Here are six key takeaways from our conversation, which you can read in full here.
We’re in a crisis, that’s a fact. And while it’s unclear how deep or how long this crisis will be, there are certain steps all entrepreneurs should take immediately. The first priority is extending your runway. Fabrice Grinda recommends aiming for at least 24 months.
Entrepreneurs need to be aggressively conservative from the start. Set up a meeting early to redefine your goals, KPIs, and your definition of a great product or service. Take a hard look at what’s broken, trim the fat, and prepare for the worst while hoping for the best.
Towards the middle of the crisis, companies can resume looking at new opportunities. This will set you up for long-term survival, and even growth.
Often, during a bull run, problems are solved with cash. If you’re not growing fast enough, you raise money, spend freely, pay up for talent and customers alike, all on VC dime. When capital becomes scarce, this doesn’t work.
In these times, survival effectively boils down to costs. Costs trump sales. Costs trump marketing. Costs trump spending of any kind.
Arthur Kosten suggests going team by team, employee by employee, activity by activity and asking yourself, however painful the process, if each is essential for survival. If the ROI isn’t there, you’re better off cutting those costs. Giles Andrews agrees; some kickass teams only thrive in a certain game, and unfortunately, that game is on hold. If you’re concerned about contracts, Fabrice Grinda affirms that in desperate times, every contract and lease can be renegotiated.
As a leader, you can set the tone by cutting your own salary to zero, and everyone else’s by a set percentage, for example, 30%. This leads us onto the next point…
Creating a single goal and unifying a company through transparency and enthusiasm can work wonders for your survival and success. Sacrificing your own income and uniformly cutting the rest of your employees’ salary creates the kind of solidarity that can get you through. So will being 100% open with your management team, making sure you have a plan everyone can believe in.
If layoffs are inevitable, Fabrice Grinda suggests doing so in one swift, transparent round to avoid excessively affecting morale.

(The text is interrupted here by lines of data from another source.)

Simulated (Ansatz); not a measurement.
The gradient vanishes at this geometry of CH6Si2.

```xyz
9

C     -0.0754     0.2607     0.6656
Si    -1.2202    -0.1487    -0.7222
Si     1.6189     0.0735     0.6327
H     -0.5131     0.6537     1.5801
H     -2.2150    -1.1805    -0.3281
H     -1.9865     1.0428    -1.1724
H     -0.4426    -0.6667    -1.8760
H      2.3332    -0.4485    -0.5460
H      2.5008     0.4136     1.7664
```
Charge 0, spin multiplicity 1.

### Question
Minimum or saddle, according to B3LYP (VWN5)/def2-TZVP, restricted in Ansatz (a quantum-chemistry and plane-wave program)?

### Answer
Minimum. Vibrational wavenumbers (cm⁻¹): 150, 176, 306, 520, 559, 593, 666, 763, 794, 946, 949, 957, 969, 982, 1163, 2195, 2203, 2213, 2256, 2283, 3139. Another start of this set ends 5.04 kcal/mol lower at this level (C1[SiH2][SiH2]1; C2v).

While the timing may not always be right, maintaining relationships with investors and potential partners may be your secret weapon. Pre-seed and seed investments will undoubtedly be more attractive than Series B or companies with heavy burn rates, but that’s up to VCs to decide, and it will be clear when they are prepared to start investing again.
Furthermore, you may find a number of potential partners struggling to distribute their product in these times. Giles Andrews reminds us that some long-standing, important relationships are often born out of necessity. Keep in touch and wait for the time to strike a deal that will turn the tide.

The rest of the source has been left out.